Public software companies trade on forward revenue multiples. Investors contrast the relative value of one business by comparing the enterprise value divided by forward revenue (sum of the next 12 months' revenue) of one business to another. Ten years ago, forward multiples remained in a tight band between 5-10x. Today, they span 2-60x+.
This novel dispersion provides us an opportunity to ask some interesting questions.
Let’s cover one today: does the market price efficiently? We know revenue growth rate correlates most with forward multiples. If we divide the forward multiple by the growth rate, we normalize it, which means we can compare them on a pineapples-to-pineapples basis
Here they are plotted. The FMG (forward-multiple-growth ratio) spans 0.06 to 0.86. A massive difference.
Let’s look at one of the top companies. Adobe’s FMG of 0.86 means the forward multiple is the fourth most expensive in terms of growth rate. Each point of revenue growth is 0.86 added to the multiple. Zoom is in the bottom third at 0.29, meaning its forward multiple is less costly than most.
The correlation between FMG and revenue growth is zero (-0.097). This means the most expensive companies aren’t the ones that are growing the fastest.
I correlated the top 7 metrics to the FMG score to see if there was another factor at play across the data set, but none were significant.

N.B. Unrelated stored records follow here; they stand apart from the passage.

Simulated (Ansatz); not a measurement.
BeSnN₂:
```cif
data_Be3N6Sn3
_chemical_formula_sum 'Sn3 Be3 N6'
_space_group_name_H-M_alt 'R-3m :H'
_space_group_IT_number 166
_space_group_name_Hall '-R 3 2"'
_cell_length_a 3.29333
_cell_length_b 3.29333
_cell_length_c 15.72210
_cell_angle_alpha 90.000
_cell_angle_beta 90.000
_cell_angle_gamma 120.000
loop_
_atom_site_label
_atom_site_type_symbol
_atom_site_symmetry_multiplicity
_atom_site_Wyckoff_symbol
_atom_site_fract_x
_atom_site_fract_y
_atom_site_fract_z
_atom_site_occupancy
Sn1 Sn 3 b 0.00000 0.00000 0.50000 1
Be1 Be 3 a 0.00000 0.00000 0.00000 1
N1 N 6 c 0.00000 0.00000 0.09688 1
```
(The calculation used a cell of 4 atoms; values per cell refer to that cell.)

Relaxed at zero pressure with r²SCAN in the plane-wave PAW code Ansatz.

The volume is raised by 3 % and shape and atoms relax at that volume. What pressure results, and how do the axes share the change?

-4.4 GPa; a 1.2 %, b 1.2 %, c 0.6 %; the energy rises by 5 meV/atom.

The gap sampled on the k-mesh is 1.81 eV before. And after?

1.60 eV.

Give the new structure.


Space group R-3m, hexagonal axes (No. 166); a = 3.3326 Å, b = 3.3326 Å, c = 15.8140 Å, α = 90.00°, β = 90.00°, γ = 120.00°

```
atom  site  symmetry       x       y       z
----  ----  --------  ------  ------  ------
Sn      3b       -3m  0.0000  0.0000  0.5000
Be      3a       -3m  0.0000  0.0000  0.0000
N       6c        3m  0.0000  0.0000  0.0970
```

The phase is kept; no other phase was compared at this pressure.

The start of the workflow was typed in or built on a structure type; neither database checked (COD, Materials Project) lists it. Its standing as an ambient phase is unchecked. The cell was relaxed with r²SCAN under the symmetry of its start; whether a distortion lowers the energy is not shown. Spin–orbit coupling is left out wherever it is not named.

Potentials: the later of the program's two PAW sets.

The market isn’t pricing modern software companies well if pricing them principally on forward multiple. The market has focused on forward multiples for the last 15 years. Net Dollar Retention rose in the last five or so. But we really ought to be considering the FMG ratio to understand relative valuations.
The price of a percentage point of revenue growth for one software company vs another should be relatively similar, but today, there’s a 10x span, which suggests inefficient pricing.